The brightest star in troubled industrial conglomerate General Electric's (NYSE:GE) portfolio is definitely the aviation unit. GE Aviation has been outperforming the rest of the company, posting high margins, revenue and earnings growth, and impressive free cash flow. 

If only the rest of GE could follow suit...but that's another story.

However, much of the unit's recent success has been thanks to CFM, its joint venture with Safran that produces the LEAP engine -- the engine used on the Boeing (NYSE:BA) 737 MAX series of planes. As you probably know, those are the planes that have crashed twice in six months, first in Indonesia and more recently in Ethiopia. The news has sent Boeing's stock plummeting. But here's why it might not affect GE Aviation...or, by extension, General Electric as a whole.

A man works on a GE aircraft turbine.

General Electric manufactures all of the engines for Boeing 737 MAX jets. Image source: General Electric.

The only option

The Boeing 737 MAX line has outsized importance to GE Aviation for two reasons.

First, it is -- or at least, was until last week -- one of the best-selling airplanes in the world. Lately, airlines across the globe have been eschewing wide-body (two-aisle) jets like the Boeing 747 in favor of narrow-body (single-aisle) planes like the 737 and Airbus' (NASDAQOTH:EADSY) also-popular A320 series. 

But the real reason the 737 MAX line is so important for GE is that unlike the A320, the 737 MAX uses CFM as its exclusive engine supplier. On some airplane models -- including the A320 neo -- customers can select which engine they want on their plane, choosing from various manufacturers' offerings. For example, when ordering an A320 neo, you could go with CFM's LEAP-B engine or Pratt & Whitney's PW1100G-JM engine. When you order a 737 MAX, you have no choice: You get a CFM engine and GE gets paid. 

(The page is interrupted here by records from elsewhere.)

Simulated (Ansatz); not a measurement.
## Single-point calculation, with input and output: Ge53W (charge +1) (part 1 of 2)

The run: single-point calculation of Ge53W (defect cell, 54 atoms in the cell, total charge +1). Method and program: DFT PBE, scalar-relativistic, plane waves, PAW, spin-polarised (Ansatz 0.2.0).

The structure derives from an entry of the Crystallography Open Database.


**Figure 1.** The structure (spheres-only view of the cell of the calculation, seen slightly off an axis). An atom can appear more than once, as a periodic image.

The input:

Check out the latest earnings call transcript for General Electric.

Walking the walk

It's worth noting at this point that nobody seems to think that CFM's engines had any role in the recent 737 MAX crashes, so there shouldn't be any liability issues for GE. Far more concerning, though, would be if customers stopped buying the 737 MAX because of the crashes. 

Already, some airlines -- including Lion Air, Garuda Indonesia, and VietJet -- have suggested there's a "possibility" they will cancel their 737 MAX orders. But that's a far cry from definitely yanking the orders. The companies that have gone on the record with such concerns account for about 450 orders of the 737 MAX.

But Boeing has 2,600 737 MAX orders on its books, many of which won't be delivered for years. Unless and until airlines start actively pulling their orders -- which likely wouldn't happen until a full crash report is available from the Ethiopian crash, and that could take months -- it's premature to be concerned. True, Boeing has temporarily suspended deliveries of its 737 MAX, but production is continuing, so this shouldn't cause any issues for GE...at least for now. 

The worst case

It's too early to worry about the potential impact on GE Aviation from lost 737 MAX sales, but let's assume the absolute worst possible scenario: Tests turn up a flaw in the planes that can't be fixed without fundamentally altering the design, the plane needs to be reengineered from the ground up, and all 737 MAX orders are immediately canceled (for the record, this scenario is incredibly unlikely). How would GE Aviation be impacted?

Well, even in this worst-case scenario, GE probably wouldn't lose out too badly. After all, those customers will still want to buy airplanes, just not 737 MAX jets. In fact, Kenya Airways has already stated it may look at the Airbus A320 neo, while other airlines have openly pondered switching to wide-body Boeing jets. However, switching to an A320 neo could cause unacceptable delays for buyers that chose to go that route, because Airbus has a huge backlog of the planes, and no delivery slots are available for at least a few years. 

Even though CFM isn't the exclusive supplier of A320 neo jet engines, it's the primary supplier thanks to problems in rival Pratt & Whitney's geared turbofan engine in 2017 and early 2018. As of mid-2018, CFM supplied 58% of A320 neo engines. That's a far cry from the 100% of 737 MAX engines it supplies, but it's still enough to keep CFM busy. In 2018, for example, CFM received orders for 3,211 LEAP engines, but is on pace to deliver between 1,800 and 1,900 in 2019. So CFM -- and by extension, GE -- has some breathing room here.

Nothing to see here

Anything less than a complete cancellation of the 737 MAX is unlikely to have much of an impact on GE. There's already a huge backlog of orders that the company's CFM joint venture is working through, which should keep the company busy while Boeing figures out how to fix any problems that exist with its popular aircraft. And even if the worst-case scenario happened, CFM is still likely to capture a majority of the business from customers who switch their orders to different aircraft.

The bottom line is you shouldn't let this affect your thesis on General Electric.